Forfeiting is described as the purchase1 of collectable receivables arising from exporting commodities or services by a finance institution or bank, subject to being unable to take recourse against the seller. Forfeiting is a flexible and alternative method of financing in comparison to traditional commercial funding techniques and it yields particularly beneficial results in commerce made with purchasers located in developed countries. Forfeiting is used in international commercial arena particularly in western European countries.

Forfeiting is basically a funding method used in foreign trade. Forfeiter purchases some credit instruments such as letter of guarantee, bill of lading, bond and other documents that may be circulated and independent from basic relation are purchased by the forfeiter from exporter and cash payment is made to the exporter in consideration of the same after deducting a certain amount of commission2.

Forfeiting is generally used in commercial relations bearing long term receivables (1 to 5 years). In case of international sales, if there is a long interval between manufacture of goods until collection of commodity prices after execution of sale contract; exporters make forfeiting contracts to ensure early funding for the manufacture to be made and also to eliminate the risk of being unable to collect receivables.

In practice, the process of forfeiting operates in the following manner. First of all, importer and exporter make a goods purchase agreement. Exporter applies to forfeiter to finance the goods that he must deliver to the importer under such contract. Forfeiter demands some details from the exporter such as identity and nationality of the importer, the commodities sold and their nature, details regarding validity and value of purchase agreement and date and term of agreement, furthermore time and terms of payment and interest rate agreed to be paid with the importer, if any, again documents to be used for debt (bond, bill of lading, letter of guarantee) and details regarding the person guaranteeing payment3.

Having fully comprehended the terms of such purchase contract, the forfeiter notifies the discount he may make to the exporter. Subsequent to exporter’s agreeing the terms and conditions of the forfeiter, a forfeiting contract is signed between the parties. Such contract is independent from basic purchase contract between the exporter and importer. The exporter must inform importer about forfeiting contract4. Hereafter importer shall make payment to forfeiter, not to the exporter.

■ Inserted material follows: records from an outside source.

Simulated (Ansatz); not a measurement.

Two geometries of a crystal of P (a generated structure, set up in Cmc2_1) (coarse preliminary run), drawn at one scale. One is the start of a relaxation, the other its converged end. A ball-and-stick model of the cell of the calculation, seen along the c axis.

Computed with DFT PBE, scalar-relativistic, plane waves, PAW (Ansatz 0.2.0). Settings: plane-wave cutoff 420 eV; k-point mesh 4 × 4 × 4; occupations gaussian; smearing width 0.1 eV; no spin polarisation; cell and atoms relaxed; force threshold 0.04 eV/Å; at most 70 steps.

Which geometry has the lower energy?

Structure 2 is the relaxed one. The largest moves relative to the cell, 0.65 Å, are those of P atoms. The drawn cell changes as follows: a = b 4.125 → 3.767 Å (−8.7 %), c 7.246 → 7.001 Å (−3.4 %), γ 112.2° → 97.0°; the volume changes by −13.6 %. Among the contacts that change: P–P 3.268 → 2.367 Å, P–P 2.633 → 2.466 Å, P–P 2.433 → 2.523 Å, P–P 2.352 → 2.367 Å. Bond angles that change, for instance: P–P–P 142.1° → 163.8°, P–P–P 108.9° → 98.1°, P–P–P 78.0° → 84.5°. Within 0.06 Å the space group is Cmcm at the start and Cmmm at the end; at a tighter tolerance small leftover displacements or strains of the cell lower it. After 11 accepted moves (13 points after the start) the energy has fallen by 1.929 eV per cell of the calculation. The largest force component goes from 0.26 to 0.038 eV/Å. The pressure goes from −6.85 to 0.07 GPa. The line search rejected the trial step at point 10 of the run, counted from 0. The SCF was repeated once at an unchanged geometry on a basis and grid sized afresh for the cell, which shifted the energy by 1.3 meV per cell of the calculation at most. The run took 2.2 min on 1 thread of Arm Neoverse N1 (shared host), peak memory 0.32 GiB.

After this, forfeiter guarantees to the bank of importer that in case of delivery of documents regarding cost, documents related to commodity shall be delivered. At this stage, the importer submits payment documents, bill etc. which are consideration for the goods he wants to purchase to his own bank and requests delivery of payment documents to forfeiter in case of delivery of documents representing commodities. If credit worthiness of importer is not very good, the bank of the importer may be demanded to provide guarantee or aval to such payment documents. The exporter, having sent the goods, submits to the forfeiter documents related to shipment of commodities. Forfeiter submits such documents to the bank of the importer and collects payment documents from the bank of the importer.

After conclusion of forfeiting contract, during the stage when the exporter has not dispatched goods yet and prior to importer’s sending cash against documents to the forfeiter, the forfeiter does not make any payment to the exporter. However, the parties are bound by the forfeiting contract and forfeiter shall pay the forfeiting price to the exporter at the moment of delivery of documents representing the goods exported to the forfeiter5.

Bond, bill of lading and policies are the most commonly used debt instruments in forfeiting. Sometimes, debt instruments used in forfeiting are prepared by the exporter and accepted by the importer and an aval or unconditional guarantee is provided. Guarantee is normally provided by the bank of the importer. However, documents without bank guarantee of some powerful companies may be accepted.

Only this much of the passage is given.